Nashville Junior High School student is one of 564 chosen to compete in a national math competition


    Adin Akbar beat out more than 44,000 applicants across 41 states to qualify for Chicago event

    NASHVILLE, AR – An 8th-grade student from Nashville Junior High in Nashville, Arkansas, was chosen out of 44,000 applicants from across the country to participate in MathCON, a prestigious academic competition hosted by Concept Schools in Chicago later this month.
    Among the 564 finalists chosen was Adin Akbar, an 8th-grader at NJHS.
    Students from 41 states took the initial exam to qualify for MathCON, which will be held at the University of Illinois at Chicago on April 23. The day-long event brings together elementary, middle, and high school students to compete through various math questions and activities for prizes such as mini IPads, gift cards, and national prestige.
    MathCON was created in 2008 by Concept Schools as a Midwest competition with just 125 participants, and has since grown into a national event. MathCON’s goal is to engage students in STEM outside of the classroom and encourage more students to enter the STEM fields, which are currently some of the fastest-growing industries in the United States.
    “We’re incredibly proud when any of our students earn recognition for their accomplishments, and we’re so excited to have Adin Akbar represent Nashville Junior High at MathCON,” his teacher Krissy Thomason said. “The STEM field is such an important part of the future, and we actively encourage our students to find fun ways to use STEM inside and outside of the classroom. This is a great honor not only for Adin, but also for NJHS.”
    “It will be a great day of entertainment for the kids,” says Ayhan Caputlu, Director of Math Education at Concept Schools and initiator of MathCON. “I am hoping for a “Big 10” NCAA-type conference model with all the same fanfare and anticipation.”

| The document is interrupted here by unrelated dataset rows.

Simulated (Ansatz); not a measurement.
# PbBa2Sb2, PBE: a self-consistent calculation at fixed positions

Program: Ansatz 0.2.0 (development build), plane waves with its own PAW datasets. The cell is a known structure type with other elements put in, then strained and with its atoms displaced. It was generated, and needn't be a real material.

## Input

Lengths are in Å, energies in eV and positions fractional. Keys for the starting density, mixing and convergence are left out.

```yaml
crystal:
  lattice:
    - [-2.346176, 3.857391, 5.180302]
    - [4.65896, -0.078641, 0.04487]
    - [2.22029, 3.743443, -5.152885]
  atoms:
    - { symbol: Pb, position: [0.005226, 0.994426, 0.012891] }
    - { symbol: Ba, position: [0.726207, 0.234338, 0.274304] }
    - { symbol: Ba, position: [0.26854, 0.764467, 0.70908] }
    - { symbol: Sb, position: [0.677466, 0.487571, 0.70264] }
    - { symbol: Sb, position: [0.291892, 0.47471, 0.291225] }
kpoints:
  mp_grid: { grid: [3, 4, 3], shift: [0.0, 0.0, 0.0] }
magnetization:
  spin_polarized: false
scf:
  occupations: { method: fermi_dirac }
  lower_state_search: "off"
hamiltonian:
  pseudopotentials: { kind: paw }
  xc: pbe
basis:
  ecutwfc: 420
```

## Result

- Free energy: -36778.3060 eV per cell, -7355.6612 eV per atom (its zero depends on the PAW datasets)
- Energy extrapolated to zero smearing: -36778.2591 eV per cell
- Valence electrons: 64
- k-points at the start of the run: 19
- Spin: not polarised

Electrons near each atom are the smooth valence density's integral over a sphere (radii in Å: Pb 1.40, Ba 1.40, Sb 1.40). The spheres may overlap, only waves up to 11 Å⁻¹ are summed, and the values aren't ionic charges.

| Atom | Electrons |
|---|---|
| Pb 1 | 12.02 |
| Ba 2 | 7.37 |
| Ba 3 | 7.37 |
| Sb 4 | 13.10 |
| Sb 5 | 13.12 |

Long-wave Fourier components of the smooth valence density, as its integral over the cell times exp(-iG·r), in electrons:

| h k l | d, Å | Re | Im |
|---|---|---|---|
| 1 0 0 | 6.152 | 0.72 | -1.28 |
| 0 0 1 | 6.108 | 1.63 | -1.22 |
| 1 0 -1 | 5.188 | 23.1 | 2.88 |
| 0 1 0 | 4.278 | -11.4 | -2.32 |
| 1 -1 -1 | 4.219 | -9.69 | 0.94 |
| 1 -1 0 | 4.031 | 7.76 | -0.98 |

    “MathCON is our way of inspiring the future leaders in science, technology, math and engineering by engaging students at a young age, making STEM fun and demonstrating its real-world applications,” said Ayhan Caputlu of Concept Schools, which organizes the event. “The competition allows us to reach students from all over the nation and help them establish, improve and maintain skills that can lead to many possibilities throughout their educational careers and beyond.”
    In addition to the approximately hour-long test, students at this year’s competition will enjoy a presentation from “math-magician” Arthur T. Benjamin, enjoy a pizza party with other participants and play an array of STEM-related games. For a full agenda, visit
    Next year, MathCON hopes to draw students from all 50 states and continue its goal of challenging students academically and promoting high-quality STEM education.